David: So it’s a spirit of creative making that is the influence. I guess that means you accept the danger of not succeeding. The risk of failure.

Nadav: Yes, that spirit joins my first picture to my recent work.  The subconscious need to express what feels meaningful and profound never goes away. I just try many ways to revisit it, to come at it from different directions.

David: The portraits you have made seem to have quite a special place in your work. As if a face, or a person, is a way to get to the tension between surface and depth. In a way, I feel the human face is already an image before it is photographed.  It is already a kind of presentation, or representation of the self, although a very fragile and elusive one.

Nadav: Yes, my photographs of people are an essential part of my practice.
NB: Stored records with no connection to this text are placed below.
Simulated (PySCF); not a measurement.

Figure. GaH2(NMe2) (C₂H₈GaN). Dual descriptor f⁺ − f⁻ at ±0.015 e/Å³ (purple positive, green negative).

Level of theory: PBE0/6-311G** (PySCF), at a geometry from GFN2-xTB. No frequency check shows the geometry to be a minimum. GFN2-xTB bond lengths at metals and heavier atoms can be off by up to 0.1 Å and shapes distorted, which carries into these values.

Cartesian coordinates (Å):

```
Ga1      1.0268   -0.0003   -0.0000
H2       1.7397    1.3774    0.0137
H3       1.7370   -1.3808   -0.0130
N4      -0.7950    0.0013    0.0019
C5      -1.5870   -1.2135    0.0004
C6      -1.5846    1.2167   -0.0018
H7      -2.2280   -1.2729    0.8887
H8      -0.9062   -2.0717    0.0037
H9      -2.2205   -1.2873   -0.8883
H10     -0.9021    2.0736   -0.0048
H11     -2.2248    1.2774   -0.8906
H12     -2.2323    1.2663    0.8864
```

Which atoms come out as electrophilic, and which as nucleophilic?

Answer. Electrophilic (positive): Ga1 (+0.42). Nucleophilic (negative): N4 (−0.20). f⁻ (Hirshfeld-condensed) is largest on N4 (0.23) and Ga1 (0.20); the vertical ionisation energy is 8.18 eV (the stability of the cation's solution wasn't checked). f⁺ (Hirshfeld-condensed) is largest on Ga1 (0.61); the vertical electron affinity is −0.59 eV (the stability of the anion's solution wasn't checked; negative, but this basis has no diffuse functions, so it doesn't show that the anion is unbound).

They follow on from my photographing landscape. When first dealing with landscape I realised that it was not the natural environment I was after but the man altered landscape. I focused on a darker nature, our destructive ambivalence to our surroundings, but I shrouded these scenes in beauty using compositions that, purely from their form, colour and weight, would have an effect on me apart from the information shown.

David: Portraiture is often thought of as a two-way exchange, between photographer and sitter, but you have talked often of the viewer being crucial to meaning. That said, there’s a real intimacy to your portraits, as if these people have been given the freedom to forget their audience momentarily. We viewers can look, without feeling we are being performed to. Is this how it is?

Nadav: I have had to think a long time about your question. Much of what I do is intuitive so finding the words is difficult. When I am in front of a person (or a landscape for that matter), there is nothing in my head that matters. I am just looking with so much concentration that sometimes it feels as if I might explode. I do want to be stirred so badly! All I want is for something to show itself, something that if I release the shutter will become an image that will stir me and unsettle me. To get close to this I must direct people very softly, subtly, and create the appropriate light so that they experience something of themselves. Any frivolous act for the viewer will never work; it would appear transparent. It has to be just for them and me. Only once this is successful does the viewer enter and make up the triangle. Artist, subject and viewer. Each one a part of the whole.

David: A portrait photograph is a fragment from an ongoing life. We cannot really know the life and yet it is difficult for a viewer to avoid imagining it.

Nadav: I don’t photograph to tell stories. I photograph to make stories possible. In other words the viewer, if they hold their gaze long enough, becomes the author of the work’s meaning, with all that has formed them and made up their life up to that point. The viewer recognises something they see printed on this millimetre thick paper and responds, not intellectually but with feeling, because they see according to their story. This relationship is fundamental to me, but it is often missed or misunderstood because photography is still considered by many people to be a record of an event. It is that, but it is not only that. How could it be?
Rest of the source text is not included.